I understand she means how the chickens are manipulated to produce more eggs. Come one though, she probably makes enough royalties from Clueless(sort of ironic?) to justify buying eggs from a source other than factory farms.
rustle-t-bombpop at 11:05AM on 10/16/09
Maybe she means cruel in the ripping the baby chickies from their mommies sense? Meh. Just means more eggs for me!
Amandarama at 11:24AM on 10/16/09
you get royalties from movies now?
jerkfaceirl at 11:36AM on 10/16/09
"[But] you see a runny poached egg walk by..."
Wait - then wouldn't that be a "walky poached egg"?
J. Kenji Lopez-Alt at 12:26PM on 10/16/09
@Kenji: groan.
Carey Jones at 12:28PM on 10/16/09
@Carey - I know... sorry.
J. Kenji Lopez-Alt at 12:32PM on 10/16/09
Some people refrigerate their eggs without any regard to how this effects the baby chicken. How would you like spending your entire gestational period inside the fridge?
redfish at 1:03PM on 10/16/09
She sounds sorta.... nuts. What a weird relationship she seems to have with her food.
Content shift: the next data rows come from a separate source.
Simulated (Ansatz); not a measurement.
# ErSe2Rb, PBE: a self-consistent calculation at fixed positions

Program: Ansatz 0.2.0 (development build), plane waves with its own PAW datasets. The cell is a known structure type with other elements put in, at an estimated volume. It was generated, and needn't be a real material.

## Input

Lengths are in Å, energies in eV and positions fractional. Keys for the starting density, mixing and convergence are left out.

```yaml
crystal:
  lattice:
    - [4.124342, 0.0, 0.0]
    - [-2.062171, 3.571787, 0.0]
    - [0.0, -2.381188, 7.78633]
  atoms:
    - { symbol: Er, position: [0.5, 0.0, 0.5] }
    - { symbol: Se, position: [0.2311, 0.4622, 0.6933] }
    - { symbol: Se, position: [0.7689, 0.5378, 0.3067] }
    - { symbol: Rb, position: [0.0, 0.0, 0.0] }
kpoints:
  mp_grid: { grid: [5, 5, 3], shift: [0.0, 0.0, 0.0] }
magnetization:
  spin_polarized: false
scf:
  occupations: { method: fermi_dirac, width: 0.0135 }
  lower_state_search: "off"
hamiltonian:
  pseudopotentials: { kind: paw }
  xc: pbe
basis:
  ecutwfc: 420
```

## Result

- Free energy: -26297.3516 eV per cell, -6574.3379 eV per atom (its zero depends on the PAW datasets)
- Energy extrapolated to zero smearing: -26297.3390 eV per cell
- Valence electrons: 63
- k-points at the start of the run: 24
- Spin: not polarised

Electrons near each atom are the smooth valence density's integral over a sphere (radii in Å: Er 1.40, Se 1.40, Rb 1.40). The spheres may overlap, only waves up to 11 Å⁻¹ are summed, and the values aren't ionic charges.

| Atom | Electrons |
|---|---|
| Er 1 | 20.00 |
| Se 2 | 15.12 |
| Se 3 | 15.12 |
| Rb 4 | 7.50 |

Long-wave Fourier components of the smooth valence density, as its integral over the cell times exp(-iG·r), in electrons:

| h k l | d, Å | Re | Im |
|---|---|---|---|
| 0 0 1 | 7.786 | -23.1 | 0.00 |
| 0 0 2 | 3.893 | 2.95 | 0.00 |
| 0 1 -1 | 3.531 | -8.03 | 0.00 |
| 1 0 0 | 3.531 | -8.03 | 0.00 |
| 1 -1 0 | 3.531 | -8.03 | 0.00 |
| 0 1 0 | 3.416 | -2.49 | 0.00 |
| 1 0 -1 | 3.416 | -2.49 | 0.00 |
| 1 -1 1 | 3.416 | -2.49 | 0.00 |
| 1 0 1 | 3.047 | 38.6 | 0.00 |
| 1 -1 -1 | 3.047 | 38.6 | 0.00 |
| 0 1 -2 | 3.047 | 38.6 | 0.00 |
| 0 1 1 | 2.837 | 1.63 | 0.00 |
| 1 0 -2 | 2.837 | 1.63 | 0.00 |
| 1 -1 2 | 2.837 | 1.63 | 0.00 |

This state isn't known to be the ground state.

Aynsl156 at 1:15PM on 10/16/09
LOL
I just don't like eggs anyway. I don't care if it hurts the undevelped fetus or not though! LOL
hungrychristel at 3:04PM on 10/16/09
Eggs are the perfect food! Aside from coming out of the ass of another animal.
chascates at 3:40PM on 10/16/09
Yeah industrial eggs are terrible and I don't miss eating them either. Now farm fresh eggs...Those chickens have awesome lives, make the best eggs, and make great soup when they stop laying.
@chascates - eggs are analogous to babies, its not the ass they come out of.
@hungrychristel - its not fetuses but rather the industrial laying hens themselves that live the most miserable existence. No LOLing involved in that mess.
christopher at 3:57PM on 10/16/09
I agree with christopher it is a mess. For the informed consumer, there was a story recently about what is done with the abundance of male chicks that are not useful because they don't lay eggs. Here is the link if anyone is interested. http://trueslant.com/nadiaarumugam/2009/09/02/casualties-of-egg-industry-male-chicks-ground-up-alive/
lexa99 at 8:21PM on 10/16/09
Thinking about food and the mechanics of it's in-gestion and out-gestion could lead to the latest trend: pop-starving. It's all the rage in LA and NYC.The abuse of the chicken egg has led to many of these "starvo's" as they're called, to publicly harass the humble chicken rancher. Big Egg soon will be the focus of many articles as is Big Corn, Big Tobacco,and Big Sugar. I say it's about time.
jfitz at 5:59AM on 10/17/09
I go to great lengths to get local free range eggs, but of course, being in Idaho and not Manhattan makes that feasible!
randomteaspoon at 8:52AM on 10/17/09
I only eat chicken eggs laid by "wild" chickens on the south slope of a hillside in Maui.... I have them rowed across the ocean one at a time and then gently hand carried by virgins to my front door.... that's how much I care... If I don't have those handy I get a dozen from the frig section at the local supermarket and start cracking!
Seriously, how would you propose they "get rid" of the non-egg laying chickens? Let them loose on a mountain top sanctuary in Wyoming?
Free range, cage free, organic diet.... All B.S. marketing terms for the most part to make people feel better about themselves or better about what they are eating. If you're getting them from a farm... good for you... while you're at the farm, go ahead and find out what happens to their chickens when they stop laying or are born male. They are either killed or are bred for meat.
Large farm, small farm.. "the journey" for the chick is still the same. On a small farm it may be more humane and more practical to do such things with more dignity. But the end result is the same.
I love chicken, I love eggs... I have also been lucky enough to see first hand where my meat comes from and how it gets from farm to table. It's eye opening for sure. But it will make you respect and appreciate everything that you will ever cook, put on your plate and eat.